Originally Posted by Skippy722
I would love to have fiber, but I'm stuck with Comcast cable or Frontier DSL.

I got Gigabit Cable at the moment in our old infrastructure area. It's awesome... I will downgrade to 250 when the promotional price is over though...
 
Originally Posted by StevieC
Originally Posted by Skippy722
I would love to have fiber, but I'm stuck with Comcast cable or Frontier DSL.

I got Gigabit Cable at the moment in our old infrastructure area. It's awesome... I will downgrade to 250 when the promotional price is over though...


I cheaped out, 25 down for $20 a month lol... the 1Tb cap is asinine though.
 
That's a really good price compared to here... My 50/10 DSL was costing me $60/month ($44.44 USD) although I had unlimited. The uncapped plans are usually 200-400gb / month cap.
 
[Linked Image]


Finally grabbed you a pic of an RBS termination. It's 180 degrees out, but meh, wasn't worth correcting.

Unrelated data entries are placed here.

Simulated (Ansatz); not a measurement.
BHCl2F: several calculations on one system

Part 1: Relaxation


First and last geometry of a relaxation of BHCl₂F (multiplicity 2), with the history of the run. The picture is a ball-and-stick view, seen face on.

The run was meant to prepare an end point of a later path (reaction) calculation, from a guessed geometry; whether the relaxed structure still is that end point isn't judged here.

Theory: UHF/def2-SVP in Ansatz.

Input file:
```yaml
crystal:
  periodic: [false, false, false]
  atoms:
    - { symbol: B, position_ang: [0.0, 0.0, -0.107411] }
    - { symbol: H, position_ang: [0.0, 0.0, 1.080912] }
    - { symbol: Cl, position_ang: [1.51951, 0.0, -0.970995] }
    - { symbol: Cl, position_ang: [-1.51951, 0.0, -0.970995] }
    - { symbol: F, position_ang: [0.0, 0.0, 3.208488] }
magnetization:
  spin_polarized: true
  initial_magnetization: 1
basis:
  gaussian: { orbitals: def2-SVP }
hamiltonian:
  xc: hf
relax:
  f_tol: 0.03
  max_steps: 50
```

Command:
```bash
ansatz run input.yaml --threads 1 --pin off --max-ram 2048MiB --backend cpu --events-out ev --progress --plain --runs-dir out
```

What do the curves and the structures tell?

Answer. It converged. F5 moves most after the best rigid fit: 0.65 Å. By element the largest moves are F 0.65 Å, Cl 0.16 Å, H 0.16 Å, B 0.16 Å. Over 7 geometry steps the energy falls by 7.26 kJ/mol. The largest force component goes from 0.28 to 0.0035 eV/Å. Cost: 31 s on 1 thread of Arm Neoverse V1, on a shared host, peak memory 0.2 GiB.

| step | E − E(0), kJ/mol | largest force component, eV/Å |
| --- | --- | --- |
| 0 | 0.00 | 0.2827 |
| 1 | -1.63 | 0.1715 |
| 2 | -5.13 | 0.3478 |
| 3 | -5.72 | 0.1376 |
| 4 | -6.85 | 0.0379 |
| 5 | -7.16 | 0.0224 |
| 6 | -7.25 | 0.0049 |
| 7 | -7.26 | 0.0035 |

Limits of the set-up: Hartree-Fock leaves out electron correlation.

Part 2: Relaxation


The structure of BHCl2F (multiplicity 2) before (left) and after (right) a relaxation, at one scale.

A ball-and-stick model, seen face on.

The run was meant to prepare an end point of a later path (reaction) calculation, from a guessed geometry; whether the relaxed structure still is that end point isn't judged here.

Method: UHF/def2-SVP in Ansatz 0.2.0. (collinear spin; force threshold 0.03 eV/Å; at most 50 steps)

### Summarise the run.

Firstly, I'm thinking my pair count is off and there are two groups of 6, so it matches your observed 12-count.
The black outer jacket is removed revealing the two jackets of 6. The one is hacked off, the other joined into the flexible yellow cable, which then has all three pairs terminated. One is backup, the other a spare.

RBS uses Corning, whilst Bell appears to use Belden.
 
That's just the introductory rate, jumps up to $45 a month after that. I'll call and lock in some other rate, probably at a higher speed, I canceled once on them I'll do it again and get satellite tv again!